Re: [PATCH] bpf: Fix use-after-free in htab elem with bpf_task_work

All of lore.kernel.org
 help / color / mirror / Atom feed

From: sashiko-bot@kernel.org
To: "Shengzhuo Wei" <me@cherr.cc>
Cc: bpf@vger.kernel.org
Subject: Re: [PATCH] bpf: Fix use-after-free in htab elem with bpf_task_work
Date: Wed, 24 Jun 2026 19:31:48 +0000	[thread overview]
Message-ID: <20260624193149.3EE921F000E9@smtp.kernel.org> (raw)
In-Reply-To: <20260625-bpf-htab-task-work-uaf-v1-1-31e711ccb159@cherr.cc>

Thank you for your contribution! Sashiko AI review found 5 potential issue(s) to consider:

New issues:
- [Critical] Unconditional call to `check_and_init_map_value` on inline element memory causes out-of-bounds writes for per-CPU maps.
- [High] Dynamic memory allocation (`kmalloc(GFP_ATOMIC)`) in the element free path breaks NMI safety and causes memory exhaustion.
- [High] Permanent bricking of `BPF_TASK_WORK` fields during in-place map updates.

Pre-existing issues:
- [Critical] LRU map eviction synchronously reuses elements containing `BPF_TASK_WORK`, causing UAF and data corruption.
- [High] Incomplete fix for UAF in preallocated HASH maps due to `extra_elems` cache bypass.
--

commit 3d208f380a67702d8970ff27139db174f1482e4a
Author: Shengzhuo Wei <me@cherr.cc>

bpf: Fix use-after-free in htab elem with bpf_task_work

This commit attempts to fix a use-after-free vulnerability when deleting
hash map elements that embed a bpf_task_work. It defers recycling through
call_rcu_tasks_trace() to wait for rcu_read_lock_trace() readers. It also
changes the sentinel value in cancel_and_free() to ERR_PTR(-EBUSY).

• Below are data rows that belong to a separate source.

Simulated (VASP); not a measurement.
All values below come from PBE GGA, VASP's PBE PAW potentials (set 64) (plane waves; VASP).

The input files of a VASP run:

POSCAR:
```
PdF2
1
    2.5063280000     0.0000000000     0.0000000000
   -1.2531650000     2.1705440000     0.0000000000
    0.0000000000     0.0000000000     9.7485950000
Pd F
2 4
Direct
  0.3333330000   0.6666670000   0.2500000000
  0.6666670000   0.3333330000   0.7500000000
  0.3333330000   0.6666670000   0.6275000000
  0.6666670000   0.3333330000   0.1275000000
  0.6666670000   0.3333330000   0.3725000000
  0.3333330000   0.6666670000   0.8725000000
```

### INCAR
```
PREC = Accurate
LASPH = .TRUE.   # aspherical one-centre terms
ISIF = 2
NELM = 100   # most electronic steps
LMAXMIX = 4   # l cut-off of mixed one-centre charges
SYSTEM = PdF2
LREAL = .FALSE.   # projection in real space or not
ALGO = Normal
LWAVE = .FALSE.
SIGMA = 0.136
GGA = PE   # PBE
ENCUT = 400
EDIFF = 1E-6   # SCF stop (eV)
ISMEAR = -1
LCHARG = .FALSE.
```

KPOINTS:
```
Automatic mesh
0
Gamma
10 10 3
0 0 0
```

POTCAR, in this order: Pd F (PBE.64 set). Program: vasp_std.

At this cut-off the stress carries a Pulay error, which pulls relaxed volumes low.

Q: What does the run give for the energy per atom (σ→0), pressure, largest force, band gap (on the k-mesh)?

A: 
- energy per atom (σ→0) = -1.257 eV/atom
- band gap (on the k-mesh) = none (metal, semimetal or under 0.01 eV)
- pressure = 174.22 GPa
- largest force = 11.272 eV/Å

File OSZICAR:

Fixes: 38aa7003e369 ("bpf: task work scheduling kfuncs")
Signed-off-by: Shengzhuo Wei <me@cherr.cc>

> diff --git a/kernel/bpf/hashtab.c b/kernel/bpf/hashtab.c
> index 9f394e1aa2e85..19fa61909e4fe 100644
> --- a/kernel/bpf/hashtab.c
> +++ b/kernel/bpf/hashtab.c
> @@ -310,6 +310,7 @@ static struct htab_elem *prealloc_lru_pop(struct bpf_htab *htab, void *key,
>  		bpf_map_inc_elem_count(&htab->map);
>  		l = container_of(node, struct htab_elem, lru_node);
>  		memcpy(l->key, key, htab->map.key_size);

[Severity: Critical]
This is a pre-existing issue, but does this synchronous eviction path in
kernel/bpf/hashtab.c:prealloc_lru_pop() leave LRU maps vulnerable to a
use-after-free?

When an LRU map is full, it triggers synchronous eviction. The victim node is
removed and immediately returned for reuse.

Since there is no RCU tasks trace grace period between eviction and reuse,
could a concurrent BPF program holding rcu_read_lock_trace() have its memory
overwritten while still in use?

> +		check_and_init_map_value(&htab->map, htab_elem_value(l, htab->map.key_size));

[Severity: Critical]
Can this unconditional initialization cause out-of-bounds memory corruption
for per-CPU maps?

For per-CPU maps, the actual map values are allocated separately per CPU, and
the inline memory returned by htab_elem_value() is only large enough to hold
the 8-byte pointer to the per-CPU allocation.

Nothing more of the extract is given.